‘Yes’ to the Aboriginal and Torres Strait Islander Voice

The New South Wales Bar Association supports the Aboriginal and Torres Strait Islander Voice

In 2023, Australians will be asked to approve an amendment to our Constitution to recognise the First Peoples of Australia by establishing an Aboriginal and Torres Strait Islander Voice. The New South Wales Bar Association supports this important reform to our Constitution

The Association has for many years endorsed the Uluru Statement from the Heart and supported the establishment of a constitutionally enshrined First Nations Voice, the first element of the Uluru Statement’s call for ‘Voice, Treaty, Truth’.

On 30 March 2023, the Federal Government introduced the Constitution Alteration (Aboriginal and Torres Strait Islander Voice) 2023 into Parliament, containing proposed wording for an amendment to the Constitution to substantively recognise Aboriginal and Torres Strait Islander peoples as the First Peoples of Australia through creation of an Aboriginal and Torres Strait Islander Voice.

On 12 April 2023, the President of the New South Wales Bar Association, Gabrielle Bashir SC issued the following message to members of the Association:

On Thursday 6 April 2023, the New South Wales Bar Council met to consider both the wording of the proposed amendment to the Constitution set out in the Constitution Alteration (Aboriginal and Torres Strait Islander) Voice Bill 2023, and the policy position that the NSW Bar should adopt, if any, in relation to the proposal to enshrine the Voice in the Australian Constitution.

The New South Wales Bar is the oldest independent bar in the nation. We have the only Bar Council which can count amongst its elected directors a First Nations silk. Many of the pre-eminent constitutional law senior counsel within Australia practise from New South Wales. The Bar Council has consulted with these experts in its consideration of the important question of the wording of the amendment.

The Bar Council voted unanimously to endorse the proposed wording for the Constitution alteration to enshrine a First Nations Voice as sound and appropriate, and to support public advocacy in support of a “Yes” vote for this substantive form of Constitutional recognition. The Bar Council did so having considered other publicly available alternative proposals and arguments for and against the wording, and for and against a “Yes” vote, including those suggesting more limited forms of recognition and consultation.

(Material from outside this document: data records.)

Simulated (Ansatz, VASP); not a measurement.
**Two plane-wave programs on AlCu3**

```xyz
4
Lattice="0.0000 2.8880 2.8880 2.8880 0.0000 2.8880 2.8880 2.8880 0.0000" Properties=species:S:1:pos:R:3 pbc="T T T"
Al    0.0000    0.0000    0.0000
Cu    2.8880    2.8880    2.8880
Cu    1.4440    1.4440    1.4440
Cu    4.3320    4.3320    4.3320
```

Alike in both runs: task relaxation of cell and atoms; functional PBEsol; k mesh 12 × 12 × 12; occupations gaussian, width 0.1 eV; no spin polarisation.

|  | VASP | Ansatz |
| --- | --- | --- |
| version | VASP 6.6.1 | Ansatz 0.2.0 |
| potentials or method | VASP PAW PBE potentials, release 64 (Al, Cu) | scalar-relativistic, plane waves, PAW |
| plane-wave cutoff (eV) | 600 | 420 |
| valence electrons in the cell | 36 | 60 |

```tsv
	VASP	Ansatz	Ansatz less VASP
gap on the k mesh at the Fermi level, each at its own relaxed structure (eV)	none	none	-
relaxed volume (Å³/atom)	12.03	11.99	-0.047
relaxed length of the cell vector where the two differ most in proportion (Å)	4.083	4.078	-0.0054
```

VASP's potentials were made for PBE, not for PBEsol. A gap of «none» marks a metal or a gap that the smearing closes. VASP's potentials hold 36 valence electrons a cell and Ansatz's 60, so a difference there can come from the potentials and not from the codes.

NSW barristers have advocated for decades on issues of concern to all Australians that have particular impact on First Nations people, including in the Royal Commission into Aboriginal Deaths in Custody and implementation of its recommendations, the Pathways to Justice Report of the Australian Law Reform Commission, advocacy for national legal service funding for Aboriginal and Torres Strait Islander peoples, reforms on heritage protection, and native title laws.

The NSW Bar Association will advocate alongside First Nations elders, leaders and grassroots communities in supporting this reform to the Constitution.

The NSW Bar supports the wording in the proposed amendment. It is time to close the gap in our Constitution.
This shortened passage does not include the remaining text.